On Thursday the head of Egypt’s Judicial Investigation Commission ordered 25 people, including Mubarak aides, to stand trial for instigating a camel charge aimed at breaking up mass protests in February.

Among those sent for trial were Fathi Sorour, a former speaker in the lower house of parliament, and Safwat Sherif, a former head of parliament’s upper house.

Several top activists have criticized the Brotherhood for having taken a back seat during the mass protests against Mubarak, and for labeling protesters who tried to organize further sit-ins in Cairo’s Tahrir Square in March and April as “thugs.”

The Brotherhood initially said it intended to boycott rallies when the goal was to pressure the military council to delay parliamentary elections scheduled for September.
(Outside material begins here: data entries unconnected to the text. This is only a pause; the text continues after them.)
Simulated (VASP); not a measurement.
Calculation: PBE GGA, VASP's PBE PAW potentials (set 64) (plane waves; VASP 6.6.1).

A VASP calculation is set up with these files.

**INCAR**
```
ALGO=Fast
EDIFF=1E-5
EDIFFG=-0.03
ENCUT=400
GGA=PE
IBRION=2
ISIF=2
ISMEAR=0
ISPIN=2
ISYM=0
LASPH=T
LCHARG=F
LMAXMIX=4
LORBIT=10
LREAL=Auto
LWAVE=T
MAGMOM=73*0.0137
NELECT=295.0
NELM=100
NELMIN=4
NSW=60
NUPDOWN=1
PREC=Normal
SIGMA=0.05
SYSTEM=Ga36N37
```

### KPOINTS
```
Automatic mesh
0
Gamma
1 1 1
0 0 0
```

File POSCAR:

“Then there were new developments on the subject that necessitated putting it for debate once more,” the Brotherhood said in a statement posted Wednesday on its website.

It cited a change in the objectives of protest organizers in which they dropped their demand to delay the elections. It also cited grievances raised by families of Egyptians killed in the revolution and foot-dragging in trials of Mubarak supporters.

In a March referendum, 77 percent of voters said they backed constitutional amendments that would allow the military rulers to hold parliamentary elections in September.

Last week, more than 1,000 people were injured in clashes between police and hundreds of stone-throwing youths in Cairo, the worst violence in the capital in several weeks. The military council said the latest events “had no justification other than to shake Egypt’s safety and security.”

The state-run Al-Ahram newspaper reported Thursday that the government planned to reshuffle senior police figures to remove officers implicated in some of the more violent crackdowns on protesters in January.

The paper quoted Minister General Mansour el-Essawy as saying he plans major changes to the police force that will include the dismissal of hundreds of topranking officers and promotion of mid-ranking officers.

“The changes will be the biggest in the history of the ministry,” he said.

For decades the Mubarak government employed Al- Ahram – Egypt’s most widely circulated newspaper – as a platform for anti-Israel and anti-US sentiment to divert attention from its domestic failings. Post-Mubarak, little in its editorial comment appears to have changed.

“In the million-man demonstrations held in Tahrir Square, only once did the demonstrators make a point of hoisting the Palestinian flag. This poses some questions about the long-term impact of these revolutions on the region and the course of the conflict with Zionists,” ran an editorial this week.